These Standard Terms and Conditions of Sale, Majestic Steel’s Order Acknowledgement, Release Confirmation, Packing List and/or P.O. (as applicable), Majestic Steel’s Customer Claims Policy, and the Majestic Steel Credit Application and Agreement contain the entire agreement with respect to the subject matter, and supersede all other agreements or communications between the parties. Any modifications must be accepted and reconfirmed by Majestic Steel. No failure or delay by Majestic Steel in exercising any right or remedy operates as a waiver (in whole or in part), or precludes any further exercise of any other right or remedy.

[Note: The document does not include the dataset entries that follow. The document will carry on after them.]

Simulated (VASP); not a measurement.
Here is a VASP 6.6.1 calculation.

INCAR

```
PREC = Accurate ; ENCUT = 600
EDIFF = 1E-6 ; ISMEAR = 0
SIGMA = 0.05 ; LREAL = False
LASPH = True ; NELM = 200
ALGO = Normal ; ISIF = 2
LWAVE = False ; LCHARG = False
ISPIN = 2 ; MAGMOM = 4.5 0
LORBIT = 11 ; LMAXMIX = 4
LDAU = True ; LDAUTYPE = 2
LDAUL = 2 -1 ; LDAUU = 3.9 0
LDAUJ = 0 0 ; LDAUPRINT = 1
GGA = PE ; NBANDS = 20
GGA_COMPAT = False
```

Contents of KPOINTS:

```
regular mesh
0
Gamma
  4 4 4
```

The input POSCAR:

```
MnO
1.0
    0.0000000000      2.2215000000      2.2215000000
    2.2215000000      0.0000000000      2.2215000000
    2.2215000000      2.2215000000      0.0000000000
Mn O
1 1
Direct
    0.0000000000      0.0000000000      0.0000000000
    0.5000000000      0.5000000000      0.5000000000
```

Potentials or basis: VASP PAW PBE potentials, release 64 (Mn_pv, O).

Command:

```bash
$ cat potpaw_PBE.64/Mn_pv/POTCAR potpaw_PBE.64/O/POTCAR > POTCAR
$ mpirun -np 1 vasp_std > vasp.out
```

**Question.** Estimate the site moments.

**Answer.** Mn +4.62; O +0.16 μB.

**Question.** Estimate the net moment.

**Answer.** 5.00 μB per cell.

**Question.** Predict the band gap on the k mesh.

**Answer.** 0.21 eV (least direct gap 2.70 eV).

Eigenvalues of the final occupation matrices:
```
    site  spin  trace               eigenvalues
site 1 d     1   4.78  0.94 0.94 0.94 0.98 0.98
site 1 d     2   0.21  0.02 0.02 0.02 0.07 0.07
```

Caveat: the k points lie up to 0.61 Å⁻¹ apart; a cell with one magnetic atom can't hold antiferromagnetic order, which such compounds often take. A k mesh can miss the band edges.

These Standard Terms and Conditions of Sale are governed by the laws of the State of Ohio.
CALIFORNIA PROPOSITION 65
California Proposition 65 (“Prop 65”) mandates notices and or warning labels (“Warning Labels”) for consumer products sold in California that contain certain chemicals. Majestic Steel has determined that some of the Material it offers for sale may contain such chemicals (“Prop 65 Material”). A Prop 65 warning is contained on Majestic Steel’s packing list (the “Packing List”) for all Material, although some Material is not covered by Prop 65. In order that Majestic Steel and Buyer may be in compliance with Prop 65, Buyer represents, warrants and covenants:
- Buyer acknowledges that it will ensure that it and its non-retail customers fully comply with Prop 65.
- Buyer shall not sell (whether directly or via Internet) Prop 65 Material on a retail-basis in California without providing advance notice to Majestic, obtaining Warning Labels, and affixing Warning Labels on all Prop 65 Material before it is sold in California.
- Upon notice from Buyer that Buyer is selling or intends to sell Prop 65 Material on a retail-basis in California, Majestic Steel will provide Warning Labels to Buyer.
- Buyer will immediately notify Majestic Steel if it subsequently determines that Majestic Steel-supplied Prop 65 Material was previously sold on a retail-basis in California.
- Buyer will not directly or indirectly sell in California, or place in commerce for sale in California on a retail-basis, Prop 65 Material if the attached Warning Labels have been removed, tampered with or obscured in any way.
- Buyer will immediately notify Majestic Steel (via email to: email@example.com) if it receives a notice that it is accused of selling any Material in violation of Prop 65. Buyer acknowledges and agrees that Majestic Steel does not have a legal duty to respond to the notice.
- Buyer will indemnify and hold harmless Majestic Steel for all damages, costs and penalties, including legal expenses and attorneys’ fees, for any violation of the terms of this section, and/or any action brought by Majestic Steel relating to Buyer’s actions or omissions under this section.